Re: A break in the evils of English (or, Sturnan is beautiful)
From: | JS Bangs <jaspax@...> |
Date: | Friday, April 26, 2002, 23:23 |
Rushing late to my defense:
> > French (and English) can *not* be used as examples of normal
> > orthography!
>
> What is "normal" may I ask? Language features can only be judged as if
> they are naturalistic or not, i.e. used in natlangs or not. Orthography
> is the same. I never ever saw a language that uses |ei| for [e] and |e|
> for [E], but I have examples of the contrary. Shouldn't that mean
> something?
How about English:
wet [wEt]
weight [weit]
fret [frEt]
freight [freit]
And Greek used to have |epsilon|=[E] (or something similar) and
|epsilon-iota|=[e:] as a general rule. Neither of these are perfect
examples, but I don't know a very large language sample, either.

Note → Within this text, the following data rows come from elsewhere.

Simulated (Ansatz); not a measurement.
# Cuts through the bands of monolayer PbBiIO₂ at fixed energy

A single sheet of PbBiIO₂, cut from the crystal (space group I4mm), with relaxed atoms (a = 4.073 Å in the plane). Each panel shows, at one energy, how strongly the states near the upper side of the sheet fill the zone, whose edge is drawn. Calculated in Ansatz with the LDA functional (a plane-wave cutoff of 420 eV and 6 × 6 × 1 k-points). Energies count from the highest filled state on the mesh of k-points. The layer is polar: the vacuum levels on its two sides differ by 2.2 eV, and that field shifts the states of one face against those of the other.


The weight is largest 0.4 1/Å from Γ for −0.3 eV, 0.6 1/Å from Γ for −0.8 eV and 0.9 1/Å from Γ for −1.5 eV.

> But the problem is that nobody uses it that way, so there must be a
> reason. In my opinion, [e] is more "simple" than [E]. I think that if we
> did a frequency survey on the use of [e] and [E], we would find that [e]
> is used much more often than [E], even in languages that have both. And
> I don't know of any language that has [E] without [e], while I do know
> the contrary. And my opinion is also that a more frequent sound should
> be written down simpler than a less frequent sound. Languages tend to
> agree with me, even if it's for other reasons. Even the IPA uses |e| for
> [e] and not for [E]!
You've misunderstood my argument. I wholly agree that |e| by itself is
most likely [e]. However, given two different graphs |e| and |ei|, I
would always always ALWAYS assume that |ei| was higher than |e|. This is
because |ei| includes |i|, which symbolizes a high vowel. To make |ei| be
a *lower* vowel than |e| is very counterintuitive.
> > Please don't write to inform me that language XYZ does something
> > different. I *know* that already. The above phonetic values are ones
> > that are general and universal, or nearly so.
>
> Of single letters yes. Not of the digraph |ei| which I have absolutely never
> seen used for [e], but did see used for [E]. So spare me with your "logic",
> when it makes spellings that will be confusing for nearly everyone!
Of course, by "nearly everyone" you mean "Frenchies." For the rest of the
world, I think you're wrong, for the reasons outlined above.
Jesse S. Bangs jaspax@u.washington.edu
"If you look at a thing nine hundred and ninety-nine times, you are
perfectly safe; if you look at it the thousandth time, you are in
frightful danger of seeing it for the first time."